We just came across a gem from the blog Conflicts and Resolutions highlighting an exchange between State Department Spokesperson John Kirby and Said Arikat, a reporter for the Palestinian Al Quds news network, during a press briefing on June 16th.
Here’s text of the exchange from the official transcript:
QUESTION: Okay. I also have a couple questions on the water supply – the Israelis cut off water supplies to the inhabitants —
MR KIRBY: Yeah.
QUESTION: — of the West Bank. Now, the Israelis, including settlers, they get about 300 liters per day, Palestinians get 70 liters per day, and this is basically Palestinian water. They siphon it from Palestinian areas. I wonder if you have any comment on that.

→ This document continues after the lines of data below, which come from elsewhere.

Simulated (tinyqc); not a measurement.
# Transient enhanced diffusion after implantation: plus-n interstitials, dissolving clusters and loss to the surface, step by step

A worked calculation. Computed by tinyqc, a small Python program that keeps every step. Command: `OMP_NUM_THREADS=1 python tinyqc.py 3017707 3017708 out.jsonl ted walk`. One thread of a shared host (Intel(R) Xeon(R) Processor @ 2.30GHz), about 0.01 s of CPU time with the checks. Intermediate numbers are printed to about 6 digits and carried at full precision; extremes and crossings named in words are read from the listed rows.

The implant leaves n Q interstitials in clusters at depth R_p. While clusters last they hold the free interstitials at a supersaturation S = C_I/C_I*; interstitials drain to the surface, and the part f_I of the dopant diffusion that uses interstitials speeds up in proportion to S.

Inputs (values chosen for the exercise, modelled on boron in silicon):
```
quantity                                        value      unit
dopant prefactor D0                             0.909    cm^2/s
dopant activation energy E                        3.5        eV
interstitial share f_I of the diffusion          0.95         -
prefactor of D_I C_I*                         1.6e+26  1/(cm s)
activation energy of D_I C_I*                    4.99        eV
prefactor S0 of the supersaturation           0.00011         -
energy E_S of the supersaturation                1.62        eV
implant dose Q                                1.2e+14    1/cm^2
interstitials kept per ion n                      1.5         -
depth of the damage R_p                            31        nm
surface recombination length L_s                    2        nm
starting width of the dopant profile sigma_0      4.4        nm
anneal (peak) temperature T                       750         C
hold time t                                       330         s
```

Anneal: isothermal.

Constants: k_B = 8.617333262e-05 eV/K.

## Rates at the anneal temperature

First, as we clearly demonstrated when this libel appeared in the British media, the claim (citing Palestinian government officials) that “Israelis cut off water supplies” to West Bank Palestinians is completely untrue. Our communication with COGAT (the Israeli authority in the territories) and Merokot (Israel’s water carrier) revealed the following.
- There have been water shortages since the start of Ramadan, but these were caused naturally by an increase in demand during the hot weather months and a shortage of supply from the mountain aquifer.
- This water shortage has affected both Jewish and Palestinian communities in the West Bank.
- Israel actually increased the water supply to Palestinians in Hebron and Bethlehem, and to all Palestinian communities at night, to accommodate Muslims observing Ramadan.
Additionally, the Palestinian journalist’s claim that Israeli settlers get over four times more water than Palestinians represents a version of a smear about ‘unequal water distribution’ that has been thoroughly debunked by UK Media Watch and CAMERA. A 2012 report from the Begin-Sadat Center showed Israelis now use only marginally more water than Palestinians, and that Israel provides more water to Palestinians than it’s obligated to under Oslo.
Finally, the charge that Israelis “syphon” water from the Palestinians is an inversion reality, as multiple reports have documented the problem of illegal Palestinian drilling into Israeli water sources.
Though Kirby admirably dismisses the allegations by Arikat, he also unfortunately cites, in Israel defense, a relatively insignificant fact – emphasized by some groups attempting the refute the charges – concerning a temporary cut water line that only affected water availability in the West Bank for a few hours.
As we’ve demonstrated in previous posts, Arikat’s charge that Israel steals Palestinian water, and cut off water to thirsty Palestinians (during Ramadan!), is the opposite of the truth.